Separately, the Xinhua news agency quoted a high-level Xinjiang official as saying authorities Friday foiled a planned "terrorist attack" on a passenger plane flying from the regional capital Urumqi to Beijing.
Both officials were speaking on the sidelines of the national parliamentary session.
Two militants were killed and 15 arrested in the January 27 raid in Urumqi, capital of the vast Xinjiang region bordering several Central Asian republics.
Five police officers were wounded in the raid when three homemade grenades were thrown at them.
"Obviously, the gang had planned an attack targeting the Olympics," Wang Lequan, Xinjiang's Communist Party chief, told reporters.

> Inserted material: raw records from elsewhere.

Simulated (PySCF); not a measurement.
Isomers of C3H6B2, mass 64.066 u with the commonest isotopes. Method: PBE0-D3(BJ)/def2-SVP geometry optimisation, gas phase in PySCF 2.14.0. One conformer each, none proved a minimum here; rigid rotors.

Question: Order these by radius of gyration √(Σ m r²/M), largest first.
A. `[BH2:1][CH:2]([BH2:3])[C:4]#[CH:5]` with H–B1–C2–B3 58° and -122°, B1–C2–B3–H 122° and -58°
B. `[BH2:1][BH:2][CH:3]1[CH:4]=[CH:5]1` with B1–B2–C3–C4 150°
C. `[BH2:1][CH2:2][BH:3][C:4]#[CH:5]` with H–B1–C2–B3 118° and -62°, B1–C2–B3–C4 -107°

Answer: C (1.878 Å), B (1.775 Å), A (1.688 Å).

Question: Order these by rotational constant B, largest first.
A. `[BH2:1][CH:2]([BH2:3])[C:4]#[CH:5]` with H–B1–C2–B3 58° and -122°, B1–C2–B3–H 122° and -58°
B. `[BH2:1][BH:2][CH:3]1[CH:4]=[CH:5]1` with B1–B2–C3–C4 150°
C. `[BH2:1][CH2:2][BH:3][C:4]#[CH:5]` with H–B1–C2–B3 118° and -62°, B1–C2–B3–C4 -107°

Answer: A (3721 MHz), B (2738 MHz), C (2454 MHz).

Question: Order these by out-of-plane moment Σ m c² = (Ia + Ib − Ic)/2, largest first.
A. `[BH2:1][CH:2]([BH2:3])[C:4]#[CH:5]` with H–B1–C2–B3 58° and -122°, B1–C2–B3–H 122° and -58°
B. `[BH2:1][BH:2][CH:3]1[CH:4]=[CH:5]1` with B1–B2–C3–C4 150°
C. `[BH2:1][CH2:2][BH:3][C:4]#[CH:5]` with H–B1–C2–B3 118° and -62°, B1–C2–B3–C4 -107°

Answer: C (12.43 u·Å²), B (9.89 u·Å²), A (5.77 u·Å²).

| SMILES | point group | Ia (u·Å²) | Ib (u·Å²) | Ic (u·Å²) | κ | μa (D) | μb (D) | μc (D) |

The group had collaborated with the East Turkestan Islamic Movement (ETIM), an obscure grouping that is listed by the United Nations as an international terrorist group, according to Xinhua.
"The Olympic Games slated for this August is a big event, but there are always a few people who conspire to commit sabotage. It is no longer a secret now," said Wang.
"Those terrorists, saboteurs and secessionists are to be battered resolutely, no matter what ethnic group they are from," said Wang, who is a member of the Communist Party's politburo.
Meanwhile Nur Bekri, chairman of the Xinjiang regional government, told reporters about what appeared to be a planned hijacking Friday.
The China Southern Airlines plane was forced to land in Lanzhou, capital of neighbouring Gansu province, because "some people were attempting to create an air disaster," he said.
The crew stopped the would-be attackers and all passengers and crew were safe, he added.
Nur did not elaborate, saying only that authorities were investigating "who the attackers are, where they are from and what's their background," Xinhua reported.
"But we can be sure that this was a case intending to create an air crash," he said, also on the sidelines of the National People's Congress.
The Xinjiang region of 20 million people is largely populated by ethnic Uighurs and other Muslim minorities, who have traditionally opposed Beijing's rule and clamoured for greater autonomy.
Delegates to the ongoing parliamentary session have promised to step up a crackdown on ethnic unrest, separatism and religious extremism in Xinjiang.
Eighteen alleged terrorists were killed and 17 captured in an army raid in January 2007 on what Beijing said was an ETIM training camp.
East Turkestan often refers to two short-lived republics established in Xinjiang by the Muslim Uighur minority, one in the early 1930s, the other in the second half of the 1940s.